My wife and I fell in love with Disney Cruise Line immediately after our first sailing, and first cruise ever, on the Dream in September of 2015. Within 3 years of taking our first cruise, we had gone on 11 Disney cruises, all of them being on the Dream except for 1. One of the reasons we were able to do this was because we are Florida residents. I had the Disney Cruise Line Florida resident discount web page as my home page and would keep my eye out for a cruise we could take. Port Canaveral is only about 7 hours away for us and those 3-night cruises on the Dream over the weekend were typically affordable and easy for us to fit in our schedule.

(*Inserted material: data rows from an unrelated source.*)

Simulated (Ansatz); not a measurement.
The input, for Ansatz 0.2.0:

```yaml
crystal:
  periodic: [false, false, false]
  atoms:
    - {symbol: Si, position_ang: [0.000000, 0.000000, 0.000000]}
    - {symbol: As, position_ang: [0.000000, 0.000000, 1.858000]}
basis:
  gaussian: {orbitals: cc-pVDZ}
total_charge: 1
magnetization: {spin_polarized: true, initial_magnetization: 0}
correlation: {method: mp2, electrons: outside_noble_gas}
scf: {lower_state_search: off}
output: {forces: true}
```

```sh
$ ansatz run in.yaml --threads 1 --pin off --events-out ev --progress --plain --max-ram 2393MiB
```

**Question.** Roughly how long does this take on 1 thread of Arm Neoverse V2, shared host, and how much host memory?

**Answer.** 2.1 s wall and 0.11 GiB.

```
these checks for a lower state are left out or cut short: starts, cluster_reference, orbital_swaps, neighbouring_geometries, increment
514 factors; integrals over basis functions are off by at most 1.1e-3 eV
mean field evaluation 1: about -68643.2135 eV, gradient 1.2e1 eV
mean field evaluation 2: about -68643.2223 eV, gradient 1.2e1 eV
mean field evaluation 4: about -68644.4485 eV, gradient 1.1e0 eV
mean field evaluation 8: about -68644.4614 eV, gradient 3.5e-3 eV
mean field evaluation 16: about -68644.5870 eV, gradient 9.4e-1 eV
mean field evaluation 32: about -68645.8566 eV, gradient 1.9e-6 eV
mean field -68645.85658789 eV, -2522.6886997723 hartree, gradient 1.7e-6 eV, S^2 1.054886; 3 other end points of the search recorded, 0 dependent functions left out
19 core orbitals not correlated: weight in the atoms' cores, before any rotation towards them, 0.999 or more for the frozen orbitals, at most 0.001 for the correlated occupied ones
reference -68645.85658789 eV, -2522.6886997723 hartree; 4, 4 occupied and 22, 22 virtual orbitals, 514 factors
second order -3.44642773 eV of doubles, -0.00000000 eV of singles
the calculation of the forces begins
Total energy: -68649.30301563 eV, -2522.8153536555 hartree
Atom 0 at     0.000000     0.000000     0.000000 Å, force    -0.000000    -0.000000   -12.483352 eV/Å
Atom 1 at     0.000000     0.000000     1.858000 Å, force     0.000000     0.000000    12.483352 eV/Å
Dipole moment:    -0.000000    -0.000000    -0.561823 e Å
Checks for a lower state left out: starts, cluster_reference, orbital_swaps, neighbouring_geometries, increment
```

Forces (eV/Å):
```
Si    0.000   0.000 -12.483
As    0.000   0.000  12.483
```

Having sailed on the Dream so many times, 13 sailings as of writing this article, the Dream became “home” to us. Whether it be a favorite crew member, activity, food, place to hang out, or just the ship in general; cruisers develop an attachment to their favorite ship. I always call the door we boarded through on deck 3 the “happy and sad door.” Walking onboard, hearing your name announced, and then all the various crew members saying “welcome home” truly made it feel like that, home. Then, of course, when we had to say goodbye, that same entrance became the sad door as the tears would fall, especially if we hadn’t booked another cruise yet.
When news of Disney’s newest ship, the Wish, came out in August of 2019 I was excited because I knew whatever Disney designed after their years of experience would be incredible. Later, when the itineraries were announced and I saw that the Dream was moving to Miami, my heart sank knowing that I wouldn’t be able to jump onboard the Dream for a quick weekend trip. How would I feel about the Wish? Would I get the same attachment towards her as I did the Dream? The questions began to flood my mind.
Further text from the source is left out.